Why Joseph Priestley is our man for climate research

Joseph Priestley could not be a more appropriate individual to inspire the work of our new climate centre at the University of Leeds. Interdisciplinary research is at the heart of what we do and Priestley, a son of Yorkshire – he was born in 1733 in Birstall, a few miles from Leeds – was an intellectual and experimentalist who was prolific in many fields, from the physical sciences to philosophy, politics and education. A clergyman, chemist and ‘furious freethinker’, he was interested in both scientific methodology and the practical application of science and he was driven by a quest for solutions, particularly to the problems of human health. Doing research to underpin solutions is core to our work too, and our focus on the global challenge of climate change is informed by some of the ground-breaking discoveries about scientific processes Joseph Priestley made two and a half centuries ago.

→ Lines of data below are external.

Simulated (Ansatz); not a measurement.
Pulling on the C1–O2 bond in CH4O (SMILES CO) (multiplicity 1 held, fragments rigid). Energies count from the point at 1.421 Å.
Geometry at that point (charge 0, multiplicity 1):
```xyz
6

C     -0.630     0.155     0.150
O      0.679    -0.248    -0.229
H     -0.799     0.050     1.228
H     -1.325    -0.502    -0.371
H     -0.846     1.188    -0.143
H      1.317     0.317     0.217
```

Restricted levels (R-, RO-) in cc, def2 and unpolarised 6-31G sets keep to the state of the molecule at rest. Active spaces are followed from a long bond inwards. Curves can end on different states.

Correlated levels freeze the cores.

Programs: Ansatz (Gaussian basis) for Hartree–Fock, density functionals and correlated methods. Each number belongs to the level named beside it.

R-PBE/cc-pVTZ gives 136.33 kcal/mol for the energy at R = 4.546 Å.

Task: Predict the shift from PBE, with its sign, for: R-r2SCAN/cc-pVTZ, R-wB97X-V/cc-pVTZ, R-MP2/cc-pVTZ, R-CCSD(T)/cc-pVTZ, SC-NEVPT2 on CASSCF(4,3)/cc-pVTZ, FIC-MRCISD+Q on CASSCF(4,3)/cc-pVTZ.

Carbon dioxide (CO2), the main greenhouse gas causing human-induced global warming, was the subject of Priestley’s earlier experiments. The gas had been discovered by Joseph Black in 1754 and was then called ‘fixed air’ (hydrogen was ‘inflammable air’ and ‘air’ itself was still seen as a single element). Priestley ‘amused himself’ by testing the fermentation fumes at his local brewhouse (the forerunner to the famous Tetley Brewery), which was adjacent to his home in Meadow Lane in Leeds, corralling the brewery hands into undertaking tasks involving burning candles and wood. Back in 1767, he could not have known the effect that this gas would have in altering the climate and changing ecosystems. Nor could he have realised the vital relationship that carbon sources and sinks have in regulating atmospheric carbon, although he did start us on the road to understanding the carbon cycle with his classic bell jar experiments involving green shoots, mice and burning candles, which were the first observations of the process of photosynthesis and respiration in plants and animals.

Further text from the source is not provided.